Securing members' benefits

Once you are comfortable that members' benefits have been identified and can be fully provided, you need to let the members know about their options and then arrange for the benefits to actually be secured. Typically this will mean offering members the choice of any cash options, such as a winding-up lump sum, and advising them that if they do not respond, their benefits will be secured by way of a 'default option' – usually a transfer to a new pension arrangement (without consent) or a buy-out policy.

Actions to consider when securing members’ benefits

Issue member option forms

Issue option forms to members, setting out all options and informing them how their benefits will be secured if no express instructions are received (eg via buy out policy). The form should alert members to any specific consequences of the default option. You may also wish to recommend that members take financial advice.

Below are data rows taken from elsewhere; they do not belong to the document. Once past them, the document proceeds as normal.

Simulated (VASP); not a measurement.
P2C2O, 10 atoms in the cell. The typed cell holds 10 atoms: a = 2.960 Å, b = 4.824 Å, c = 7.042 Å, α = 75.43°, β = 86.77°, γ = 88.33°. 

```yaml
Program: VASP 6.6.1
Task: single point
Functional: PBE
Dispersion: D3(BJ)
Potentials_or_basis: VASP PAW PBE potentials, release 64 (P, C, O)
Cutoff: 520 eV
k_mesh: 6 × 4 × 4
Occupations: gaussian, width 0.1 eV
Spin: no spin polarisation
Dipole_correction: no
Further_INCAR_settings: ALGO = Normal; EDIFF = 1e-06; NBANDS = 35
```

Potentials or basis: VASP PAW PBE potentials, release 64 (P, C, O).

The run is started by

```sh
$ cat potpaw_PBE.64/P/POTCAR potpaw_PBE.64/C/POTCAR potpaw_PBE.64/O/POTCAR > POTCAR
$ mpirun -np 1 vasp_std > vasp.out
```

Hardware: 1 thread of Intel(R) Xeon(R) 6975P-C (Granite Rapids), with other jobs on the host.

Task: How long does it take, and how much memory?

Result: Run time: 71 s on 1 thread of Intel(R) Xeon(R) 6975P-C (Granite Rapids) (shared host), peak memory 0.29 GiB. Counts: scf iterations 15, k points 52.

Process any member requests for alternative options

Process any member requests for options other than the default option. This might include requests to transfer out (with consent), for winding up lump sums, or for retirement options. This will normally be done by the scheme's administrators.

Provide confirmation to members

Confirm to members once personal options have been processed.

Transfer remaining scheme assets and members to the selected new arrangement

Transfer remaining scheme assets and members to the selected arrangement – this might be a new pension scheme, or a buy-out policy.

3. Prepare for and enter formal wind up of the scheme (stage 2)
5. Completing the wind up process (stage 4)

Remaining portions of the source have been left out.